Railheads: ‘there is no grumbling’

This is one of many letters sent by staff of the Great Western Railway Audit office at Paddington who had enlisted to fight in the First World War.

Mark Anthony Russell, 4 February 1916, France. Born: 30 March 1883, Regiment: Railway Troop, Royal Engineers, Regiment number: 138053, Rank: Sapper, Died: 1965

The photograph shows John Higgs, whom Russell knew and who was also in the Railway Troop, Royal Engineers. (RAIL 253/516)

Transcript

My Dear Bertie

… I am pleased to say I am still in the same job and getting to understand the run of things. It is very interesting work, as you would imagine. It is a real line here, sometimes we are pushed and carry on till the early hours of the morning. I might say there is no grumbling about tea money, overtime or bonus quotas putting in as much as eighteen hours a day sometimes and it would not do to send deputations to the chief who is also hard at it, in his room; there is a special way of dealing with such in the army.

Of course one never knows how long this may last I may have marching orders to proceed elsewhere any day. Each day is absolutely a day unto itself here. We don’t count tomorrow.

I see you have been visited with a blizzard, we also have had a severe touch of winter and at the present moment it is snowing hard outside. The shutters are closed and the work is being carried on by lamplight, this is necessary owing to the glass having recently left the windows in small fragments some souvenirs [shells] having called upon us. When the weather is fine we are fresh air fiends now both day and night except that we close the shutters when snowing or raining. The latter it is often doing.

There are hosts of interesting things I could write you about but these will do later on when I have the pleasure of seeing you. Lieut. Dunton’s crowd was hereabouts, but I did not run up against him.

I suppose the Derby* entries have commenced to run now. I met another GW fellow the other day, Sergeant Gregory, a Slough fellow. I think George Jones would know him. I have seen this fellow at Paddington but did not know him to speak to.
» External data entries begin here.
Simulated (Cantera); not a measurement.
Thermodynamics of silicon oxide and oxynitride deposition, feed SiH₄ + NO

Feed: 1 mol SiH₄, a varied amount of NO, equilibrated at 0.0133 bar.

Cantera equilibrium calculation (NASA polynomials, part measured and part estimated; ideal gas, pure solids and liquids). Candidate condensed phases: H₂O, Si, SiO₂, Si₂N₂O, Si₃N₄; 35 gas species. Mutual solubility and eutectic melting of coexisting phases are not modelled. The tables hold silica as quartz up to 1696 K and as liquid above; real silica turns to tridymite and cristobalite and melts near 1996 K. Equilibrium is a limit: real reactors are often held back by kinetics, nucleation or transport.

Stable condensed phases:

I had a letter from Longmoor Camp. Must correct information. J. Higgs is in the Railway Transport Engineers with another friend of mine, Watton of Windsor who was in the Finance office…

*This was a voluntary recruitment policy in Britain created in 1915. The idea behind it was that men who voluntarily registered would be called to serve in the forces only when necessary. Men were classified according age and marital status, and single men were to be called first.